Much like the start of 2008...
Jan 05, 2009
Chore time for me isn't what it used to be when I was growing up on our eastern Iowa farm, but taking care of two horses in the morning before I head in for work gives me a little time to think about the day ahead. Each morning, stop at this spot to get a feeling for the "tone of the day" - and some attitude about agriculture and the markets.
I was thinking…
... welcome to 2009!
If you've already heard that too much, I apologize. But everybody deserves a welcome to the new year and I'm happy to offer one, too!
Much like the start of 2008, the markets are focused on the "outsides" -- crude oil and the value of the U.S. dollar in particular.
Much like the start of 2008, traders are wondering about soybean production potential of Brazil and Argentina. And this year, the market is also concerned about corn production potential in both of these South American competitors.
Much like the start of 2008, investors are wondering where they should be putting their money. And while the Dow is well under the level that started 2008, stock prices were already well off the highs at the start of 2008 and equities were "falling out of favor" with investors.
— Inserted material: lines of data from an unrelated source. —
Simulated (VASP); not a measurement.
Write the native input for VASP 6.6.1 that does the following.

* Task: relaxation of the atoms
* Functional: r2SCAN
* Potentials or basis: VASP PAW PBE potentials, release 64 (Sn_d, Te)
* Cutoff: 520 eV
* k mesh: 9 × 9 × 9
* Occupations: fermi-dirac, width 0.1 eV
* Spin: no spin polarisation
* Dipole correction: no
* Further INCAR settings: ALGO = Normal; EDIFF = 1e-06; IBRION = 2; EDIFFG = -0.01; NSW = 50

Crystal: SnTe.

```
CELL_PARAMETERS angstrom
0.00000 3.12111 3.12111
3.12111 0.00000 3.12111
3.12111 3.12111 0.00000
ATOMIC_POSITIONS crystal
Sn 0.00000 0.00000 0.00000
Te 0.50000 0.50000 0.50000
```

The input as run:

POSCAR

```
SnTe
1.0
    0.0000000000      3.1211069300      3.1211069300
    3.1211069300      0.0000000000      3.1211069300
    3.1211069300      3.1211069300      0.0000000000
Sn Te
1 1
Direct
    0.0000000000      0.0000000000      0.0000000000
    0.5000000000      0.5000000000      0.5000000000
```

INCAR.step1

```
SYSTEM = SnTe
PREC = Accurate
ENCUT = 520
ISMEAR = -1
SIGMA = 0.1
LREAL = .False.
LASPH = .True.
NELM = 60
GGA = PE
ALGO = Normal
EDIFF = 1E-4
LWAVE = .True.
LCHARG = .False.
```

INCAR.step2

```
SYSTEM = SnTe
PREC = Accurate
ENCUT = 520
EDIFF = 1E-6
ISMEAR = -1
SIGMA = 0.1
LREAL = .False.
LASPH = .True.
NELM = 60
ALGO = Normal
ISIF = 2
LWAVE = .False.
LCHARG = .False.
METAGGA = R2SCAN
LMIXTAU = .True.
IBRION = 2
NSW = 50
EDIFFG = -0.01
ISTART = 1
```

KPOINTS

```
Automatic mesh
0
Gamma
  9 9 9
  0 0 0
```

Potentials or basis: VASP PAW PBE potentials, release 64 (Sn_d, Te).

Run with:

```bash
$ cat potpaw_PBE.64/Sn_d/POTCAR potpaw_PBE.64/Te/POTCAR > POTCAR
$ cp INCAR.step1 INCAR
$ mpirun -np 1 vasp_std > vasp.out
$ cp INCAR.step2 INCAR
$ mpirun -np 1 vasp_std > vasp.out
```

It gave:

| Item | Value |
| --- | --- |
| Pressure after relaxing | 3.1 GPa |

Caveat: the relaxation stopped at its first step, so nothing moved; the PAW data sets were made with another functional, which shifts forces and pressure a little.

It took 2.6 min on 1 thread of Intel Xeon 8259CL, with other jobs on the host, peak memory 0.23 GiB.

Much like the start of 2008, input costs for U.S. producers are higher than year-earlier and traders are wondering just how much impact that will have on your acreage decisions for the year ahead.
Much like the start of 2008... well -- you get the idea. There are many areas where the start of 2009 differs from the start of 2008, but there many (MANY) similarities between the start of this year and the start of last year.
That doesn't mean we should expect 2009 price action to replicate what we saw in 2008... but it does mean the potential for that does exist. First on the list of items to check off in 2009 is figuring out where investors are likely to put their money for the first quarter of 2009. Next on the list is figuring out the production potential of South American corn and soybean crops.
After that... we need to figure out just how higher input costs will impact the acreage mix in the U.S. for 2009. We also need to figure out when the corn market will finally realize that steady-with-year-ago acres isn't enough acres for 2009 -- that would point carryover solidly under 1 billion bushels and likely force another season of rationing.
In the livestock markets, the start of 2009 is different from the start of 2008 in one very important way: Beef and pork production are expected to trend down throughout the year starting now. If demand (domestic and export) can hold close to steady, tightening supplies promises a brighter pricing picture for both cattle and hogs in the year ahead.
So... Happy New Year! Now... let's roll up the sleeves and figure out what these markets need to know to get 2009 started!